I would like to ask you about your practice. You have all been practising meditation here, but are you sure about the practice yet? Ask yourselves, are you confident about the practice yet? These days there are all sorts of meditation teachers around, both monks and lay teachers, and I'm afraid it will cause you to be full of doubts and uncertainty about what you are doing. This is why I am asking. As far as Buddhist practice is concerned, there is really nothing greater or higher than these teachings of the Buddha which you have been practising with here. If you have a clear understanding of them, it will give rise to an absolutely firm and unwavering peace in your heart and mind.

Making the mind peaceful is known as practising meditation, or practising samādhi (concentration). The mind is something which is extremely changeable and unreliable. Observing from your practice so far, have you seen this yet? Some days you sit meditation and in no time at all the mind is calm, others, you sit and whatever you do there's no calm - the mind constantly struggling to get away, until it eventually does. Some days it goes well, some days it's awful. This is the way the mind displays these different conditions for you to see. You must understand that the eight factors of the Noble Eight-fold Path (ariya magga) merge in sīla (moral restraint), samādhi and paññā (wisdom). They don't come together anywhere else. This means that when you bring the factors of your practice together, there must be sīla, there must be samādhi and there must be paññā present together in the mind. It means that in practising meditation right here and now, you are creating the causes for the Path to arise in a very direct way.

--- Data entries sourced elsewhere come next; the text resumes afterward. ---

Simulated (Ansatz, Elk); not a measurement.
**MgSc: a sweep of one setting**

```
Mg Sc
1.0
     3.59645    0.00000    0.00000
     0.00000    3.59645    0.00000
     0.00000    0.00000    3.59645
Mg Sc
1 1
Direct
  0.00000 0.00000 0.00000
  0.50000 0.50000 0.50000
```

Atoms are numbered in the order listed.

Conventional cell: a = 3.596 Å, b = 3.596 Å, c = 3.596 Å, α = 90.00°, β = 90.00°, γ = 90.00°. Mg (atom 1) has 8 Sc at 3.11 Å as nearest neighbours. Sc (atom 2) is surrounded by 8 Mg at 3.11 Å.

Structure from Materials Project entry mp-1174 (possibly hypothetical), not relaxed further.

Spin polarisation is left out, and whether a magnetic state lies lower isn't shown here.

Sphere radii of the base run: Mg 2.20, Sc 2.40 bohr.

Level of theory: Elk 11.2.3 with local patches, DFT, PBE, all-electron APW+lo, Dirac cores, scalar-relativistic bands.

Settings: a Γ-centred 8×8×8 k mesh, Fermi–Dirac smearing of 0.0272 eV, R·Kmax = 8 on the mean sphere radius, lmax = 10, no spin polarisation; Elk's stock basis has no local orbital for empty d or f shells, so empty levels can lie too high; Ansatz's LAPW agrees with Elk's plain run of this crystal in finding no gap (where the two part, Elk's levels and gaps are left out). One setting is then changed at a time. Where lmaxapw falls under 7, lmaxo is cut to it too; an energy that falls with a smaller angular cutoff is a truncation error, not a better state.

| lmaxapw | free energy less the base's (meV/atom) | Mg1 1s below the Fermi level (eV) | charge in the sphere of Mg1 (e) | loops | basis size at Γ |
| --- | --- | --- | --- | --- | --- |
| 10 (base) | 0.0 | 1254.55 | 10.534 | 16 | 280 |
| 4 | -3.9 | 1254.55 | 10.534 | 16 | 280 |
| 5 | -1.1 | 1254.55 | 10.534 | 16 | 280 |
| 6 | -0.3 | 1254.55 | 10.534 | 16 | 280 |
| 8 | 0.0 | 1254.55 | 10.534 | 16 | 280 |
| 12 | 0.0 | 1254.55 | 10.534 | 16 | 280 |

In sitting meditation you are taught to close your eyes, so that you don't spend your time looking at different things. This is because the Buddha was teaching that you should know your own mind. Observe the mind. If you close your eyes, your attention will naturally be turned inwards towards the mind - the source of many different kinds of knowledge. This is a way of training the mind to give rise to samādhi.

Once sitting with the eyes closed, establish awareness with the breath - make awareness of the breath more important than anything else. This means you bring awareness to follow the breath, and by keeping with it, you will know that place which is the focal point of sati (mindfulness), the focal point of the knowing and the focal point of the mind's awareness. Whenever these factors of the path are working together, you will be able to watch and see your breath, feelings, mind and ārammana (mind-objects), as they are in the present moment. Ultimately, you will know that place which is both the focal point of samādhi and the unification point of the path factors.

When developing samādhi, fix attention on the breath and imagine that you are sitting alone with absolutely no other people and nothing else around to bother you. Develop this perception in the mind, sustaining it until the mind completely lets go of the world outside and all that is left is simply the knowing of the breath entering and leaving. The mind must set aside the external world. Don't allow yourself to start thinking about this person who is sitting over here, or that person who is sitting over there. Don't give space to any thoughts that will give rise to confusion or agitation in the mind - it's better to throw them out and be done with them. There is no one else here, you are sitting all alone. Develop this perception until all the other memories, perceptions and thoughts concerning other people and things subside, and you're no longer doubting or wandering about the other people or things around you. Then you can fix your attention solely on the in-breaths and out-breaths. Breathe normally. Allow the in-breaths and the out-breaths to continue naturally, without forcing them to be longer or shorter, stronger or weaker than normal. Allow the breath to continue in a state of normality and balance, and then sit and observe it entering and leaving the body.

Once the mind has let go of external mind-objects, it means you will no longer feel disturbed by the sound of traffic or other noises. You won't feel irritated with anything outside. Whether it's forms, sounds or whatever, they won't be a source of disturbance, because the mind won't be paying attention to them - it will become centred upon the breath.

If the mind is agitated by different things and you can't concentrate, try taking an extra-deep breath until the lungs are completely full, and then release all the air until there is none left inside. Do this several times, then re-establish awareness and continue to develop concentration. Having re-established mindfulness, it's normal that for a period the mind will be calm, then change and become agitated again. When this happens, make the mind firm, take another deep breath and subsequently expel all the air from your lungs. Fill the lungs to capacity again for a moment and then re-establish mindfulness on the breathing. Fix sati on the in-breaths and the out-breaths, and continue to maintain awareness in this way.



Footnotes

...nimitta1
Nimitta: a sign or appearance, that may take place in terms of seeing, hearing, smelling, tasting, touching or mental impression, and which arises based on the citta (mind), rather than the relevant sense faculty. Examples of nimitta include: the seeing or hearing of beings in other realms of existence, precognition, clairvoyance, etc.